Among retail investors, the younger set is a lot easier to convince about equity investments. Probably the most challenging set of retail investors to convince about equity are also the ones who need equity the most - the segment of middle-aged conservative investors, who have got comfortable with FDs and RDs and the perceived safety of these deposits.
At Vista Wealth, we adopt a 6 step calibrated process to get such investors into equity funds. The first two steps tackle the need aspect and the next 4 tackle the conviction aspect. It has been our experience that tackling the need alone is not enough for this set of investors. You have to spend a lot more time and effort in helping them build conviction, because it is finally only conviction that helps them remain invested through bouts of market volatility.
Following a goal planning approach is the best way to establish the need for equity investments. As we all know, there are the 3 variables that we have to juggle with - size of goal, the amount of investment and rate of return. Very often, clients find the required rate of return higher than their comfort zone. This is typically where equity should come in, as we all know.
Equity only by a process of elimination
We never suggest equity straight away as a solution - because we know that is not an area of natural comfort. So, we go by a process of elimination. We first look at whether the goal size can be reduced. Then we look at whether more resources can be committed towards the goal. Then we discuss what investors are more comfortable with for multiplying money - real estate. We look realistically at the amount available with them for investing in real estate, their own convictions in buying property at these prices in this market and more often than not, clients come to a conclusion that real estate is not a viable option. When all other options are eliminated to the satisfaction of the client, we then turn to equity. It's important to go through this process, as otherwise clients may sometimes get a feeling that equity is being "hard sold".

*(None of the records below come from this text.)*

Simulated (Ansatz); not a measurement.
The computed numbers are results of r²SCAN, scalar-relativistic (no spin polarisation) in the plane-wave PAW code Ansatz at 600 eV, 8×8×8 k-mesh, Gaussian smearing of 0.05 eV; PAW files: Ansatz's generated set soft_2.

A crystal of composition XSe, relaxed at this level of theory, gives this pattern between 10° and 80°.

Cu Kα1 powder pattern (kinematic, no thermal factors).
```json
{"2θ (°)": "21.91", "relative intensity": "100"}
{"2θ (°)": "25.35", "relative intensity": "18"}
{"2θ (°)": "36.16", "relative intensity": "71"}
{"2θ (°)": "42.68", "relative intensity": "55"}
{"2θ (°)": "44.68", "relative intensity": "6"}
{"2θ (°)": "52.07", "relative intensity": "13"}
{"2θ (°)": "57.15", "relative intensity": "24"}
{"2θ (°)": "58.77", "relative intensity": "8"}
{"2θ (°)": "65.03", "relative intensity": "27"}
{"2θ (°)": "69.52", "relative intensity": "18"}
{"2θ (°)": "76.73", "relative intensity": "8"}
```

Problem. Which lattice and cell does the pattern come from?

Once the attention is firmly on equity, only then we start discussing data. There is of course, lots of data available to show historical returns over the long term, but in our experience, what works best is to show rolling returns charts. That takes away the whole debate on timing of entry and exit. You are able to show that irrespective of when you begin your journey, if you stay invested for the long term, you will get healthy returns - comfortably in the zone or above the zone of the required rate of return for the client's goals. While discussing data, it's important that your own conviction comes through clearly in your body language - in your non-verbal communication. This is the phase where the client is looking to trust you on what you are saying - and a lot depends not just on what you say, but how you say it.
Once we share all the data, we never move in immediately to start SIPs. We give the client time to think and reflect. We make it a point to invite him to the next investor education seminar that we conduct, which we do regularly. In these seminars, there is a lot of discussion on equity, and there are many people who participate, ask questions and discuss. When this retail client sees the subject of equity being discussed in a larger gathering, his fears and apprehensions subside and conviction increases. We also encourage these clients to come to the seminar with their key influencer. It may be the spouse in most cases or a friend or relative in other cases. Most investors have one key influencer in their investment decisions - you need to ensure that the influencer is not negatively biased on equity, especially when the negative bias comes only due to lack of information.
Sales are closed on stories, not on data. Once the ground work has been properly established, we talk "stories" that help clients relate better to what equity investing is all about. There are many popular stories - like comparing equity investment with planting a mango sapling. You need to nurture it for the first 5-7 years without expecting anything from it. Do this well, and the mango tree will provide you bountiful fruits for the next 25-30 years. If you get hasty and start expecting fruits in years 2 and 3, you will get nothing but disappointment. Stories like this help clients understand what to expect from equity and how to get the best results from equity. Stories also help build conviction - because finally what the client will remember and take away is the mango tree example and not the figures in the rolling return chart. Its important to show the data, but its equally important to back it up with a story that sells.
This is a critical step. After doing all the hard work, and getting the client convinced, it is tough for any salesperson to do this, but we always insist on starting small. We start with a smaller SIP than what the goal requires. It is important for clients to be as comfortable with real investments in equity as they are with our presentation on equity. Once we begin the journey in a modest way, we work with the client to gradually increase his SIP amounts to the required level, based on his comfort.
Retention in times of volatility
When we go through this 6 step process, we find that even conservative middle aged savers with a history of FD investing get comfortable with investing in equity funds, the right way. This conviction helps them remain invested through bouts of market volatility. Not everyone is immune to volatility - some do get nervous and come back to us and ask us whether they should exit. Apart from reviewing the documentation that we signed earlier, where risk profile, time horizon etc are clearly spelt out and signed, we remind them of the stories that we discussed and the need for patience. Some get convinced, some are still anxious. For those who remain anxious, we simply suggest, "Why don't you let the SIP run for another year and see for yourself. If you are still uncomfortable, we can always stop it and pull your money out." This is a simple strategy to "buy time", and it works most often. Clients remain committed to their equity SIPs, may not be because they fully bought the long term story, but because they see sense in the "let's put this on our watch list" strategy. This is also one way of "doing something" about your underperforming investment, which is what they really want to do. There is a need to "take action", and that action can be "put it on watch list" rather than "exit".
Challenging, yet rewarding segment
Selling equity funds to not-so-young conservative savers is a challenge, but the rewards of going through this structured process are high for both - client and us. From a business point of view, the SIP amounts of these clients tend to be much larger than young savers because their income levels are much higher. We also get to work on moving the FD portfolio into suitable mutual funds over time, thus making the relationship remunerative for us. And what we have also seen is that it is this segment of clients who tend to give us the maximum referrals, because they know that we have made a difference in their ability to meet their own financial goals.